This week at work, I was helping one of our data scientists mirror A/B test assignments made in our adserver logic in Snowflake. To do so, I needed to create a Snowflake user defined function (UDF) that implemented the same logic.

Snowflake

I wanted them to be able to call the UDF in a simple way, defining the size of each test variant inline, rather than having to store the config in another table and then query it out. Something like this:

select data_science_experiment_assignment('hash_key', [["control", 20], ["treatment", 80]]);

Because of the way the hash ring was implemented in the adserver, I also knew I wanted the UDF to receive a Python List as a parameter, but I couldn’t find Snowflake documentation that explicitly told me what Snowflake type would map to the Python type. After a little trial and error, I found that defining a list in the query above generates a VARIANT, that can then be mapped to a Python List.
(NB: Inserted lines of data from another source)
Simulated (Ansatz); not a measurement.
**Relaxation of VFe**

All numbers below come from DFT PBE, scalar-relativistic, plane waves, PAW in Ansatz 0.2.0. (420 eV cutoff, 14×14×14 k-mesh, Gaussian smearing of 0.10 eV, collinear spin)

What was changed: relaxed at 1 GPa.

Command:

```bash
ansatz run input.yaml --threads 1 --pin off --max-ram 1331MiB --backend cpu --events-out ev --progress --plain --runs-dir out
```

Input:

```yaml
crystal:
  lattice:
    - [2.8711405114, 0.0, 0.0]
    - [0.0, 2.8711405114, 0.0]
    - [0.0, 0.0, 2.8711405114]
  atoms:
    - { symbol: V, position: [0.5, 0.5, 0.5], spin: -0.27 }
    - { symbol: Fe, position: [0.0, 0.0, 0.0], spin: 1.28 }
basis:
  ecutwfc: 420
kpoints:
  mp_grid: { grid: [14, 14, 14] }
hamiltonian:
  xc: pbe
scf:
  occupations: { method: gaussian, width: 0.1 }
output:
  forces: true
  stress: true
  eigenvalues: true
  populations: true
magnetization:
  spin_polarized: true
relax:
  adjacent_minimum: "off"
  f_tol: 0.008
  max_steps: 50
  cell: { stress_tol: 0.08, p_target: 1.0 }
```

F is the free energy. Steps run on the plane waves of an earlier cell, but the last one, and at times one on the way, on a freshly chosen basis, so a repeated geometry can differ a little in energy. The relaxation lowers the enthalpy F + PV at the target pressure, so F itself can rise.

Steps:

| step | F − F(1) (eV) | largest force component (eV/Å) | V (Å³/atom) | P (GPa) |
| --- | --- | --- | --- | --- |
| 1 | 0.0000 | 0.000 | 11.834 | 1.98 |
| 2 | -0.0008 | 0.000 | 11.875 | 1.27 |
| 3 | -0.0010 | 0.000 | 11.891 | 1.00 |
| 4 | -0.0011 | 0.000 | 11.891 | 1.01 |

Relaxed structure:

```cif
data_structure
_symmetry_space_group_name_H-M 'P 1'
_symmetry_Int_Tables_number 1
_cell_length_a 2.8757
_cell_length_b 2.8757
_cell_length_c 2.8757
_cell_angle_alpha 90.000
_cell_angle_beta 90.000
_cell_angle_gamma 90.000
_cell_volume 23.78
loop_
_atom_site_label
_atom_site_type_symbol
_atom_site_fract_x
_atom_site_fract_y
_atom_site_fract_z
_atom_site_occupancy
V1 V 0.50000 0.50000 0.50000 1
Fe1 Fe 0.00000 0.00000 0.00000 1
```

Here’s the UDF minus the implementation:

create or replace 
  function data_science_experiment_assignment(input string,  thresholds variant)
returns string
language python
runtime_version = 3.8
packages = ('python-xxhash==2.0.2')
handler = 'udf'
as
$$
from typing import List, Tuple
import xxhash

def udf(input: str, thresholds: List[Tuple[str, int]]) -> str:
    ...
$$;

If you’re familiar with Python UDFs in Snowflake, this should look pretty straight forward. The main caveats are that the packages parameter lists the Python libraries to install, and the handler parameter is the name of the function we define in the Python code block.

Hopefully this helps someone out. If not, I’m sure I’ll look back on this the next time I need to do something similar.